The Reminder

The Reminder

Volume XXXVIII, #36: He To Whom We Pray

“To whom then, will you liken God?” Isaiah 40:18

“God, being infinite, can never be fully comprehended by our minds . . . Our conception of him can never correspond with the reality . . . but can only represent the reality, and stand for God within our souls, till nobler thoughts arise and reveal them- selves as our interpreters” (James Marineau, Prayers in the Congregation and in College).

Marineau’s quote is as right as it is inescapable. Try as we might, the finite can never fully grasp the infinite. Whatever we think about God—the Ultimate Reality— is only a rough approximation, and even our best thoughts will fall ten thousand miles short of Him. But despite our limitations, not only does God want us to think of Him, He tells us how to think of Him. In the very heart of the Sermon on the Mount, in the section known as the Lord’s prayer, He tells us to think of Him as our Father.

Christ doesn’t philosophize or theologize on prayer and God in His preaching; He gets commonplace. He brings heaven close to earth by telling us to approach God as a Father. For those fortunate enough (like myself) to have had the best dad in the world (Matt. 7.7–11), father is a rich term—so rich that God wishes us to think of Him that way. Around seventy times, Christ spoke of God as Father; it seems He wanted to lodge the idea deep within us.

That believers should think of God as a Father is a stunning declaration. The great George MacDonald was born into the gloom of Calvinism, and the concept of God he inherited (mostly, from his grandmother ) was of an awesome, almighty, terrible Being; unsmiling and infinite in His displeasure; angry with sinners; eager to pounce whenever they failed. But MacDonald had a father who was warm, understanding, compassionate, forgiving; always ready with an arm to wrap itself in love around his son’s shoulder. When MacDonald read in his Bible that God is our Father, he slowly started to hope against hope that the true God was not the one portrayed by his grandmother or his church, but one like his own kind father. In the introduction C. S. Lewis penned for MacDonald’s fantasy novel Phantastes, he wrote, “From his own father, he [George] said, he first learned that Fatherhood must be at the core of the universe. He was thus prepared in an unusual way to teach that religion in which the relation of Father and Son is of all relations the most central.”

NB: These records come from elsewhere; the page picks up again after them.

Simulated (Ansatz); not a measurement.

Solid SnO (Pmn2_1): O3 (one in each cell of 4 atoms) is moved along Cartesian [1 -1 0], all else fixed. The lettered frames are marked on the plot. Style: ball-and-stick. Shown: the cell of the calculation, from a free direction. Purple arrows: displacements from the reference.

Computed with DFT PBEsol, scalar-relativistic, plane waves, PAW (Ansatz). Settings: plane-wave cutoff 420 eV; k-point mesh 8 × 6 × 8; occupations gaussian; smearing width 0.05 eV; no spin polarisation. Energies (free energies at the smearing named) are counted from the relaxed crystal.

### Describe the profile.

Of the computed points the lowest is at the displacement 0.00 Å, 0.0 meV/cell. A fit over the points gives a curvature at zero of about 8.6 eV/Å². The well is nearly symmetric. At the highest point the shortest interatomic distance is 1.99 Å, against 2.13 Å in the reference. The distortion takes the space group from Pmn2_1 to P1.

When we pray, we are not praying to a Calvinistic headmaster, or to an aloof deistic Maker, or to the projection of human desire upon an Olympian peak; we pray to a loving Father. It’s good we remember this. And one of the best ways to do so is by beginning our prayers the way Christ taught. Our Father who art in heaven is a revelation of one of glory’s most precious secrets. Of all relations, it is, indeed, the most central.